July 29, 2008
Exhibit 5
Execution Copy
July 29, 2008
Messrs.
X. Xxxxx Xxxx
Xxxx X. Xxxx, and
Xxxxxxx X. Xxxx
000 Xxxx Xxxxx Xxxx
Xxx Xxxxxxx, Xxxxx 00000
Re: Side Letter Agreement
Dear Xxxxx/Xxxx/Xxxxxxx:
This letter agreement relates to the Stockholders Agreement of even date herewith by and among CC Media Holdings, Inc., BT Triple Crown Merger Co., Inc., Clear Channel Capital IV, LLC, Clear Channel Capital V, L.P., X. Xxxxx Xxxx, Xxxx X. Xxxx, Xxxxxxx X. Xxxx and the other parties thereto (the “Stockholders Agreement”).
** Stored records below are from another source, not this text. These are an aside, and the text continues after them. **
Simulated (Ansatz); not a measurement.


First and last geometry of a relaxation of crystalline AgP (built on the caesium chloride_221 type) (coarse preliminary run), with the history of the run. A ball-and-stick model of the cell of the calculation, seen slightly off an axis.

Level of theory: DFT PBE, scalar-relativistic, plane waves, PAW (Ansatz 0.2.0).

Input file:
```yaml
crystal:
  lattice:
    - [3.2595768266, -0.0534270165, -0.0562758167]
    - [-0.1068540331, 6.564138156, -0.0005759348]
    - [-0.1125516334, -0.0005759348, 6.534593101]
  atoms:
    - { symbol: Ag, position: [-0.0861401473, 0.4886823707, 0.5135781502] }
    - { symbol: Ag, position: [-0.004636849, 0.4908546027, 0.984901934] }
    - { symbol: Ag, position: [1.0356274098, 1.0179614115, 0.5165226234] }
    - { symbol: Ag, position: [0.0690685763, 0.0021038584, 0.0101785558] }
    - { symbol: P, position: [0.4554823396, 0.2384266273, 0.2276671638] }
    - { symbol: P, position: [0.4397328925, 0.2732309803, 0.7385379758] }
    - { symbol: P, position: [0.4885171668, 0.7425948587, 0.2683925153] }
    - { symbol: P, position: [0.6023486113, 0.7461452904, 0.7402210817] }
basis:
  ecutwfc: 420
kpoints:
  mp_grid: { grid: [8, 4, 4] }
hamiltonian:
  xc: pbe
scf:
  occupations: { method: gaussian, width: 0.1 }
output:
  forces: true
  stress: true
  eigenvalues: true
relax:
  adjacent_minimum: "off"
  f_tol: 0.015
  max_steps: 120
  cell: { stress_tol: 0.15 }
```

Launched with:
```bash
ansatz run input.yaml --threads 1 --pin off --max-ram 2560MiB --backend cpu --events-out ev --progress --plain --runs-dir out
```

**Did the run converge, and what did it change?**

The purpose of this letter agreement is to supplement the agreements of the undersigned parties that are contained in the Stockholders Agreement. Accordingly, the Company, Capital IV, Capital V, X. Xxxxx Xxxx, Xxxx X. Xxxx, Xxxxxxx X. Xxxx and the other undersigned Executive Stockholders hereby agree, on behalf of themselves and their respective Permitted Transferees, heirs, representatives, successors and permitted assigns, as follows:
1. Whenever the term “Minimum Executive Holding Period” is used in the Stockholders Agreement in relation to X. Xxxxx Xxxx, Xxxx X. Xxxx or Xxxxxxx X. Xxxx or any of their respective Permitted Transferees, that term will be deemed to mean the period commencing on the Closing Date and ending on the date that is the earlier of (a) the seventh anniversary of the Closing Date and (b) the third anniversary of the closing of the Qualified Public Offering.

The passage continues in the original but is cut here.